"Yes, our electoral system is in substantial ways anti-democratic, and the influence of money in politics is pernicious, and Republicans suppress the vote in earnest. But those things have been true forever. They are a given. The job of capitalizing on the enormous demographic disadvantage that the upper class faces in the class war falls to the Democratic party. The Democratic party, however, has never had any interest in really capitalizing on it.

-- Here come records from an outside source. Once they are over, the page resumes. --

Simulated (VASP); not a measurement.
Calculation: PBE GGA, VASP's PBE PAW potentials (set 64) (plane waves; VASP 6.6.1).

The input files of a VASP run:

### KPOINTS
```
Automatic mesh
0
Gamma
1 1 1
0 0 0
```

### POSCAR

"Now, Bernie Sanders is threatening to make the class war reality by winning the Democratic presidential nomination. His biggest obstacle is not the Republican candidate – a rich, evil cartoon man who is a perfect foil for Bernie’s analysis of what plagues us – but the Democratic establishment. In their eyes, he is an existential threat to their traditional approach of determining their stance on moral issues by finding a point halfway between 'What’s right' and 'What the Koch brothers are advocating via attack ads.'
"You can sense their panic, rising like tree sap. As time grows shorter and the polls in Iowa and New Hampshire trend in Bernie’s favor, the Third Way-style Democrats voice increasingly desperate warnings that a party that lost to Trump may be about to make a mistake. The Wall Street set throws more money at Joe Biden; the famous columnists who backed the Iraq war sound the alarm about unelectability; the candidate who lost to a reality television clown joins in the doomsaying. A Hollywood casting agency specializing in budget comedies could not assemble a less credible group of opponents. One of Bernie Sanders’ greatest advantages in the race is that many of the most unlikable hypocrites in America despise him."
The rest of the story:
Bernie Sanders' real obstacle is not Trump. It's the Democratic establishment. by Hamilton Nolan (The Guardian)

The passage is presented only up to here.